Ripple may benefit from new Supreme Court makeup in XRP lawsuit
“The major questions doctrine holds that courts generally should not defer to agency statutory interpretations that concern questions of “vast economic or political significance.”
As the public awaits the court’s upcoming ruling on what may be the SEC’s final attempt to keep the Hinman-related documents away from Ripple, the public looks for clues as to how the case will play out.
One key influencer within the XRP community is John Deaton, the attorney who successfully acquired Amicus Curiae status for the XRP Holders in the SEC v. Ripple case and is currently representing over 67,000 of them.
“Major questions doctrine” weakens SEC’s statutory interpretations
John Deaton, who was a Twitter following of more than 200,000 users, has recently referred to attorney-influencer James K. Filan to remind the public that one should be thinking about the bigger picture when looking at the precedent-setting case that is SEC v. Ripple.
Deaton wrote the tweet in the context of the recent Supreme Court ruling restricting the U.S. Environmental Protection Agency’s (EPA) power to regulate carbon emissions.
The current makeup of the SCOTUS, which has also recently overturned Roe v. Wade, may be more prone to weaken the power of government agencies. This could be a threat to the SEC as the financial watchdog continues its regulation-by-enforcement practice. In case of an appeal, the current environment in the United States may be favorable to the defendants.
On 30 December 2020, one week after the filing of SEC v. Ripple, James K. Filan wrote: “When it comes to SEC v. Ripple, and all the different federal agencies trying to regulate crypto, start thinking about the bigger picture, like Chevron deference, the major questions doctrine and our new Supreme Court makeup.
“The major questions doctrine holds that courts generally should not defer to agency statutory interpretations that concern questions of “vast economic or political significance.” Why should just one agency get to decide questions of “vast economic or political significance?”, he continued.

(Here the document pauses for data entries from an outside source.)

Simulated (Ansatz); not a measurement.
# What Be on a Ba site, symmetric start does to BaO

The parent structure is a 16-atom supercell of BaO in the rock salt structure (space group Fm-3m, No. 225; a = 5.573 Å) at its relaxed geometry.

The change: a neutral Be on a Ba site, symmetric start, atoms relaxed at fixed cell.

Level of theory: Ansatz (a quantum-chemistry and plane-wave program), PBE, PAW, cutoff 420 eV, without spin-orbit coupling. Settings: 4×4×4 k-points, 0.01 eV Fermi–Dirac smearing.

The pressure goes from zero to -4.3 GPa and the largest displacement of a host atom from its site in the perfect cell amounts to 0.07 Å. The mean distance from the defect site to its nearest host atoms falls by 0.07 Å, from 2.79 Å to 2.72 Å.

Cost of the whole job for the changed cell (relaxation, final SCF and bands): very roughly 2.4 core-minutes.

“With the rapid evolution of crypto, why should one agency, wether SEC, FINCEN or DOJ get to set the rules instead of having specific Congressional guidance? Especially when they come to different conclusions. We can’t look at individual cases without more specific guidance. Crypto, like Ripple, is treated differently depending on the country. Yet how this case is decided is of worldwide economic and political importance. We can’t have one-off decisions. We need guidance if the U.S. is going to compete in this space.”
The question now is if crypto will be deemed as a question of vast economic or political significance to fit the “major questions doctrine” argument.